A very interesting thread on the forums in the past few days started by a guy called Ackter.
Ackter's dilemma - as it shall henceforth be known (!) - was the following... he had a youth whose wage demand had shot up from 1.2k to 6k, and wasn't sure whether or not to auto-extend at that rate or risk a wage auction. This is a dilemma that a lot of managers are going to face in the coming seasons! In the end - since the player wasn't yet really good enough for the first team football he had been getting - Ackter risked a wage auction with a max bid of 3k. But he was overbid by someone else who entered 7.5k, and so the player left with Ackter only receiving 16k compensation from the AQ fee. Ackter's argument is that he should have received more, perhaps with a rate set in a similar manner to the way the tribunal system works in real life. He mentioned the figure of 100k ish plus sell on clause perhaps being reasonable in this case. This prompted an interesting and passionate debate about whether the system should change, but I don't want to comment on that here...
Instead, I want to look at strategy within the current system and ask how could Ackter have managed his risk? Basically in the situation he was in he had three options:
1 - Hold his nose and pay the auto-extend rate.
2 - Let it go to wage auction as he did.
3 - Before the player's contract expired put him in a transfer auction.
I want to explore option 3 some more.
Now lots of people don't like using the transfer auction route because they say it guarantees they'll lose the player, whereas in a wage auction they still have a chance of keeping him. And of course it's true that just before the wage auction period can be the worst time to put a player in transfer auction, since prices come down a bit with other managers waiting for wage auctions.
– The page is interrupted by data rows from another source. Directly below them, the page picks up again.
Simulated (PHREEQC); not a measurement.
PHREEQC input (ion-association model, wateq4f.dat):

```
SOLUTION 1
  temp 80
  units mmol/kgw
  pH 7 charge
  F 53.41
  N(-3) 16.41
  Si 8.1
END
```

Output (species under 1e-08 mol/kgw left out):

But I want to suggest that a transfer auction can be a great way of testing the waters before a possible wage auction. Take Ackter's case. He knew that he was only willing to bid a maximum of 3k for this player in wage auction. So he would know that a bid of 3.1k would see him lose the player for just 16k compensation. Now someone making a bid of 3.1k for this player would end up paying the 16k AF plus a 31k signing on fee (3.1k x 10) for a total of 47k. Of course Ackter only sees 16k of this money.
So what if Ackter had put the player in a transfer auction with a starting bid of 50k, perhaps throwing in a 10% sell-on clause for good measure? If no-one bid, Ackter could be reasonably confident that no-one was willing to bid more than 3k for the player in wage auction, and could go on to risk it. If somebody bid over 50k then yes Ackter would lose the player - but if this happened he was going to lose the player in wage auction anyway! The difference now is that all of the 50k comes to him, rather than most of it flowing out of the system as a signing on fee. And of course he's got his sell on clause. And there's a chance that multiple managers will bid, and drive up the price, giving him more compensation.
Of course this isn't a risk free system. It assumes that all interested managers see the transfer auction, and furthermore that managers actually sit down and make a calculation about whether a player will be cheaper to sign in transfer or wage auction - not all FML managers are that rational!! But I think it's a reasonable way of managing your risk in these sorts of situations.